Military Court In Marib starts trial of 175 Houthi militia leaders


September Net

Military Court In Marib held Tuesday the 1st session of the trial of 175 Houthi militia leaders involving in the Houthi coup against the constitutional institutions and serious criminal case No. 4 of the year 2020.

The session headed by Judge Aqeel Taj al-Din considered those accused persons as fleeing from Justice, and they shall be tried for their involve in establishing illegal entity and illegal relationship with a foreign country and destabilizing situations in the Republic of Yemen in all sides including economic, political, social and diplomatic sides.
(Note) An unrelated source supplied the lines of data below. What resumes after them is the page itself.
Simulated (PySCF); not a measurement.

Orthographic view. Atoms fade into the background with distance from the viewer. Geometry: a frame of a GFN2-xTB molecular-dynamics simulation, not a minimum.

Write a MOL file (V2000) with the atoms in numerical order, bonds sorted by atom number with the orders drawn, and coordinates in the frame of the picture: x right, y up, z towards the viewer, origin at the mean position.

The list included key military and political leaders from the militia’s 1st and 2nd ranks. The prosecution charged top seventy-one of Houthi leaders of participating in the establishment of an armed terrorist organization called “Ansar Allah” headed by the first accused leader and under the supervision of the second along with military leaders from the Lebanese Hezbollah, and Iranian Revolutionary Guard.

The prosecution said that the accused 72  have participated with their followers in promoting extremist takfirist ideas that contradict the provisions of the Holy Quran, Prophetic Sunnah and constitutions and laws, as well as they participated in resisting public authorities, assaulting the armed and security forces, killing some of military leaders, and looting heavy, medium, and light weapons.

The prosecution pointed in its accusation that the above-mentioned had cooperated with a foreign country, endangered the national security of Yemen to danger, and worked to clear the Arab national identity and the cultural dimension of Yemen.

It also said that the accused leaders sought to undermine national unity to dismantle the geography of the internationally recognized Republic of Yemen and divide the land and the people on the basis of regional, sectarian, racial, and ethnic lines.

It added that all the accused  participated in the coup against the republican system and its constitutional powers by force of arms and violence, and worked to place the President of the Republic, the supreme commander of the armed forces, under house arrest, and then attempting to kill him, by aerial bombardment of Al-Maasheq Palace in Aden.

The accusation indicated that the accused militia leaders had harmed the national economy and seized the state’s resources, then they were from the first to the 175 attacking the governorates, besieging some of them and seizing the state’s institutions, and also had killed and wounded thousands of Yemenis, including civilians, military men, women, and children.

The prosecution demanded to punish the suspects according to the law, that the movement be classified as terrorist, taking into consideration their trial as runaways from justice.